Validate the individual lines of an XYZ file with one or more conformers.

The following points are ensured:

  • The first line of each structure block contains only a valid integer specifying the number of atoms in the block.

  • The number of atoms specified in the first line of each block matches the number of atoms specified in the first line of the first block.

  • Each atom line contains exactly one valid element symbol and three valid cartesian coordinates (x, y, z) that can be converted to floats.

  • The number of atom lines in each block matches the number of atoms specified in the first line of the file.

  • The elements in each block are identical and in the same order as found in the first structure block.

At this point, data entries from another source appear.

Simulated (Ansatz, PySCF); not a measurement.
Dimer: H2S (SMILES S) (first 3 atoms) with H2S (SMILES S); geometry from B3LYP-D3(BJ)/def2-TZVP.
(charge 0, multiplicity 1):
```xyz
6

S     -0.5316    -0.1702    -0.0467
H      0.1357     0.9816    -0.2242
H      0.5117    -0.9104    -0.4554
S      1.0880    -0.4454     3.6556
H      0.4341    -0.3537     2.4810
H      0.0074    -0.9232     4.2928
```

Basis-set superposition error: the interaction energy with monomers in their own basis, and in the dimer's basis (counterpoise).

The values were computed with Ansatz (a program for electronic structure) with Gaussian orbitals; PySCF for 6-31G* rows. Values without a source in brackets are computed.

Please note: These checks are not exhaustive and beyond them the user is responsible to ensure that the individual structure blocks represent conformers of the same molecule.

Parameters:
file_linesList[str]

The individual lines of the XYZ file.

number_of_atomsint

The number of atoms in the molecule as defined by the first line of the XYZ file.

Returns:
Tuple[List[str], List[str], Optional[str]]

A tuple containing:

  • A list of the comment lines of each conformer block.

  • A list of strings, each string representing one conformer’s atom lines.

  • An error message if the file lines are not valid, otherwise None.

bonafide.utils.io_.extract_energy_from_string(line)[source]

Read the energy and its unit from a string and convert it to kJ/mol.

Supported energy units are: kcal/mol, kJ/mol, and Eh (Hartree).

Parameters:
linestr

A string containing the energy value and its unit.

Returns:
Tuple[Optional[float], Optional[str], Optional[float], Optional[str]]

A tuple containing:

  • The energy value as submitted if found (or None if no valid energy is found)

  • The unit as submitted if found (or None if no valid unit is found)

  • The energy value converted to kJ/mol (or None if no valid energy is found)

  • An error message (None if no error occurred).

bonafide.utils.io_.read_mol_object(mol)[source]

Process an RDKit molecule object for incorporation into a molecule vault.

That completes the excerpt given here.